Last Updated Sep 4, 2009 6:46 PM EDT
- The decline in jobs wasn't as bad as the leap in the unemployment rate suggested-but that's not good news. Uncle Sam's payroll survey showed 216,000 jobs lost, which University of California, Berkeley's Brad DeLong thinks wasn't too terrible. There are two problems with this, however.
- The first is, the headline unemployment rate leaped because many people who had been too discouraged to look for work came back into the labor force in August--drawn, no doubt, by the happier economic news of the summer--and found there still wasn't any work for them.
- The second problem is, that 216,000 jobs lost per month is roughly the run rate of our two most recent recessions, as Arpitha Bykere, senior analyst of Nouriel Roubini's RGE Monitor, points out. The sole reason the phrase "only 216,000 jobs lost" doesn't sound deluded is that we were losing 600,000 jobs a month after Lehman collapsed a year ago. But judging just by these job-loss numbers, we're still in the middle of our labor recession.
- The broadest figure for unemployment took a big jump to from 16.3% to 16.8%. This is the one that includes discouraged workers and those working part time because they couldn't find full time work. Atlanta Fed president Dennis Lockhart thinks this is the real unemployment number.

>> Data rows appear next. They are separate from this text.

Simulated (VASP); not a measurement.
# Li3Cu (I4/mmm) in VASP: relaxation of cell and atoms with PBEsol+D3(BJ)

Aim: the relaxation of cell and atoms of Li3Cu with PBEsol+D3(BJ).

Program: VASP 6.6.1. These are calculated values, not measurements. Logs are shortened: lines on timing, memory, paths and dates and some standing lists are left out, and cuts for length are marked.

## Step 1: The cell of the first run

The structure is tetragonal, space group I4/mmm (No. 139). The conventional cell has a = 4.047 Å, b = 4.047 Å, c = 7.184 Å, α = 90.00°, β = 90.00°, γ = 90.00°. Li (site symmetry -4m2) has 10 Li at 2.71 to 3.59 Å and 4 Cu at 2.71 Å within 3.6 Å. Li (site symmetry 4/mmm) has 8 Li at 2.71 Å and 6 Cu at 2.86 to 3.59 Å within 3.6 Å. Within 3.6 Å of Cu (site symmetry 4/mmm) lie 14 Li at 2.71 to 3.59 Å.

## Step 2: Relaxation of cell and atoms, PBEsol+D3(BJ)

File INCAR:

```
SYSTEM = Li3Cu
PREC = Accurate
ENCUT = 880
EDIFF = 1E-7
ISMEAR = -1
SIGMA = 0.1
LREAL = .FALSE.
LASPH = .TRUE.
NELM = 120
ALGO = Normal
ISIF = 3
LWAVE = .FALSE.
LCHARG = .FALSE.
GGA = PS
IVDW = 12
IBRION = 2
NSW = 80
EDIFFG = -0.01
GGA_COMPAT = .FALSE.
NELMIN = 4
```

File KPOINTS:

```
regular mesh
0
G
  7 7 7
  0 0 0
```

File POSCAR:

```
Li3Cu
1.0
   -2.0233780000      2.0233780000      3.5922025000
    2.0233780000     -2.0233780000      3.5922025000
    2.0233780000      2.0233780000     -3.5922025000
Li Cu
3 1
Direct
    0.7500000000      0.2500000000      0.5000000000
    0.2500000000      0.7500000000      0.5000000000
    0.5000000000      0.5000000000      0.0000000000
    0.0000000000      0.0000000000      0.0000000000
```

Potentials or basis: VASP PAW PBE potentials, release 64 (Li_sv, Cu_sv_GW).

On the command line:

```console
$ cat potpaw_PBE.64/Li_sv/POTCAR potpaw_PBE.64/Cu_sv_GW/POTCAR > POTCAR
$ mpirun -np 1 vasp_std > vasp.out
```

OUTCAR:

- Hours worked went down Economist Clair Brown of U.C. Berkeley points out that today's unemployment numbers are artificially boosted by the number of people working reduced hours and sharing jobs-a recession-fighting tactic that American companies haven't used for decades. You can see the effect in the sharp drop in hours worked, particularly in the goods-producing sector, where they've gone from over 40 hours a week a year ago to just over 33 in August. When the recovery eventually comes, employers can just boost people's hours at first; they don't have to re-hire.
Any silver lining? Well, Clair Brown says the "incredibly resilient" U.S. labor market will adapt. Eventually. But not for many Labor Days to come.